Light-emitting diodes (LEDs) are one of the trendiest technologies in the greenhouse industry. There are particularly interesting opportunities with LEDs in the production of young plants (plugs and liners) and high-wire vegetable (tomato, cucumber and pepper) crops.
The question is not if, but when, LEDs will become commonplace for plant lighting in commercial greenhouses. Opportunities also exist for LEDs in completely enclosed environments, especially when there are prospects to produce plants during much or all of the year.
It’s probably obvious, but light is critical to plant growth and development. Light controls growth of leaves, stems and roots; plant architecture (plant height and branching); and flowering (time to flower and flower quality). The growth and development of LEDs is based on human applications — both indoor lighting (homes and offices) and outdoor lighting (street lights and parking garages). Although there are some similarities to lighting for plants as there are for people, there are also many differences. People don’t flower, and people don’t branch or elongate based on the light environment. Most people prefer white light whereas that’s not necessarily true for plants.

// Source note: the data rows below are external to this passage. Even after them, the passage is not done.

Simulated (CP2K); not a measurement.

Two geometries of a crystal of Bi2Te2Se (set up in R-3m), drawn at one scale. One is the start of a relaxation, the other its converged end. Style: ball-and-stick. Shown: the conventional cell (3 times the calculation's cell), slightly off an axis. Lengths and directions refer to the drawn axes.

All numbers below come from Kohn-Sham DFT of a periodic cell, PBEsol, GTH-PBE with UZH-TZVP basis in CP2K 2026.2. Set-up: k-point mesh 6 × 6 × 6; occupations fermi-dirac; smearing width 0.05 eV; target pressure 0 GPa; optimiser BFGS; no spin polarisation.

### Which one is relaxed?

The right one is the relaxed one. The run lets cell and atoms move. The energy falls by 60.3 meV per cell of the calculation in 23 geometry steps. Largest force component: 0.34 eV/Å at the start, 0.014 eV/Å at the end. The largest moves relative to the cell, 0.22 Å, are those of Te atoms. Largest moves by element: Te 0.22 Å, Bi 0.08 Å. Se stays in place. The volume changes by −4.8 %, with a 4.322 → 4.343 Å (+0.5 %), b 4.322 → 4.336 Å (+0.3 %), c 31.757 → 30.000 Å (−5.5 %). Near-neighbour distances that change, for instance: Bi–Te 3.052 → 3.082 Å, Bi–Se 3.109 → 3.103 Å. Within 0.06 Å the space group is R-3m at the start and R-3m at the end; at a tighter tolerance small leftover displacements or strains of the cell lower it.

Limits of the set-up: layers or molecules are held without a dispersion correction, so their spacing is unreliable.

In late 2010, a grant was funded by the USDA National Institute of Food and Agriculture through the Specialty Crop Research Initiative to investigate the development and application of LEDs in specialty crop production. This multi-disciplinary team includes faculty and graduate students at Purdue University, the University of Arizona, Rutgers University and Michigan State University, as well as the company ORBITEC. We have a stakeholder group that includes a broad range of ornamental and vegetable crop producers, providing input and support (financial and otherwise) in this project.
Scientific research is a relatively slow and rigorous process. Experiments have to be conducted so plant responses can be specifically attributed to treatment effects, and not some other, potentially confounding variables. When we provide lighting treatments to crops, we have to carefully and meticulously ensure that other factors, such as light intensity, temperature and fertility, are similar among treatments. In addition, experiments are often repeated to ensure what happens the first time happens the second time. This helps improve the confidence we place in results from lighting treatments.
Recently, we developed a website for our LED project (http://leds.hrt.msu.edu ) that provides information about our project’s objectives, background information on the desirable attributes of LEDs, unbiased publications about greenhouse lighting from our group, and the people and companies involved. There are two recent additions to this website: 1) presentations delivered to scientific and grower groups, which provide updates on the research being conducted and 2) a frequently asked questions page that presents responses to 14 questions about LEDs for plant applications. Some of the questions we address are:
• Why use LED lighting in greenhouses?
• What color spectrum should be used and should it
• When selecting an LED system, what are the most important things to be considered?
Our team is certainly not the only group working with LEDs for plant applications; universities and companies throughout the world — especially in the Netherlands — are determining how to best use LED technology for different plant production situations. As we move forward, it is important for potential users of LEDs to be able to separate marketing claims and hype from scientific, research-based information. Presently, the limiting factor to the installation of LEDs in commercial greenhouses is cost. A return on investment will be more favorable in situations where lighting is used much of the year and where electricity costs are especially high.